A lot of work remains to be done before a new Norwegian sustainability standard (NRFM) can be adopted. However, the scientist who has led the effort to create the draft that is now up for consideration believes that a new standard will be finalised and adopted.
“The work that has been done on the development of a new Norwegian sustainability standard provides a solid foundation for the further process, and for discussions in various industry forums about the need for such a standard for fisheries in Norwegian waters”, says Nofima scientist Marianne Svorken.
She has led the project which, funded by the Norwegian Seafood Research Fund (FHF), has had the goal of developing a sustainability standard for Norwegian fisheries, based on Norwegian conditions.

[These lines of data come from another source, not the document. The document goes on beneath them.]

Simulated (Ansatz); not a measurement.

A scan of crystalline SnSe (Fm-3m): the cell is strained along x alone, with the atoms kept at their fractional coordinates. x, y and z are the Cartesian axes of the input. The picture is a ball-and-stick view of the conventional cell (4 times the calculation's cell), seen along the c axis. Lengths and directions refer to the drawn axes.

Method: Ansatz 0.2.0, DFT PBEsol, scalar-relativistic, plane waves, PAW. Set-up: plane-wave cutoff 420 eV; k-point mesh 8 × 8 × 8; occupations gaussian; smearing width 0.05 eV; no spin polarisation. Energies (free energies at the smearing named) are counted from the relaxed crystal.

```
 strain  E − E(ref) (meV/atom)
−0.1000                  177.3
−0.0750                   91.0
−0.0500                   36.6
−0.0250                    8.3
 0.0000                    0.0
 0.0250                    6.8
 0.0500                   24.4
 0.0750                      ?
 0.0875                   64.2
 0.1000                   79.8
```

Representatives from Seafood Norway, The Norwegian Coastal Fishermen’s Association, The Norwegian Fishermen’s Sales Organization, Fiskebåt, The Norwegian Fishermen’s Association, The Directorate of Fisheries, The Ministry of Trade, Industry and Fisheries, The Institute of Marine Research and Nature and Youth have all provided input regarding the work on the Norwegian standard.
Even better management
The draft has now been finalised. The Norwegian standard was developed by Global Trust, which also developed similar standards for Iceland and Alaska, and is based on the same model.
However, before the Norwegian Responsible Fisheries Management (NRFM) certification scheme can be adopted, a good deal of work remains to be done regarding further development, accreditation, financing and administrative structuring.
“Therefore, it is important to focus on the fact that an important goal of the standard is to help ensure that the management of Norwegian fisheries can be even better, while allowing industry actors to use it as documentation of sustainable seafood”, says Marianne Svorken.
Testing more fisheries than just cod and haddock, ISO65 accreditation of the programme’s governing body and GSSI approval are the processes that remain before any new Norwegian standard can be adopted. In addition, the scientists recommend that work should continue on the details of the standard and communication in order to gain even more knowledge about how such a scheme can best work in Norway. At the same time, they believe that further work needs to be done on a long-term funding model based on future clients, so that this is ready before the scheme is eventually transferred to a newly created organisation.
The scientists also believe that the scheme should not be owned by the industry’s own interest organisations.
– “We believe that either a separate organisation should be created that can own and operate the scheme, or that alternative routes should be explored in order to find entities that can take ownership of the standard”, says Marianne Svorken.
Across industry organisations
Sustainability certification is important in order to achieve market access to our most important seafood markets. The Marine Stewardship Council (MSC) has been the dominant and pretty much the only provider of third-party certification for a long time.
“Competing with MSC is not a goal in itself, and as this standard stands so strongly in the market, there is no doubt that Norwegian fisheries are still served by, and even depend on being MSC certified in order to satisfy several of the international markets. Nevertheless, we consider it beneficial to also have a standard that is directly adapted to the Norwegian fisheries”, says the project manager for the development of Norwegian RFM.
However, if the scheme is to work, there is a need for all sections in the industry to contribute, and that the implementation of a national certification body is carried out through collaboration across industry organisations. As a result, this will help to develop and improve Norwegian fisheries in accordance with the guideline requirements for environmental labelling in the Food and Agriculture Organisation of the United Nations (FAO).
Collaboration with Iceland and Alaska
Alaska and Iceland were early in establishing their own programmes to document their sustainability through an alternative RFM standard.
Iceland’s RFM has been described as a competitive scheme that has several advantages, including low operating costs, national control and the possibility to differentiate based on origin. The main challenges, however, are that they are too small and therefore not competitive enough. However, a collaboration between Iceland, Alaska and Norway will help the RFM schemes to achieve enough prevalence to become a solid actor in the market. This opens up a number of new opportunities within both marketing work and cost savings.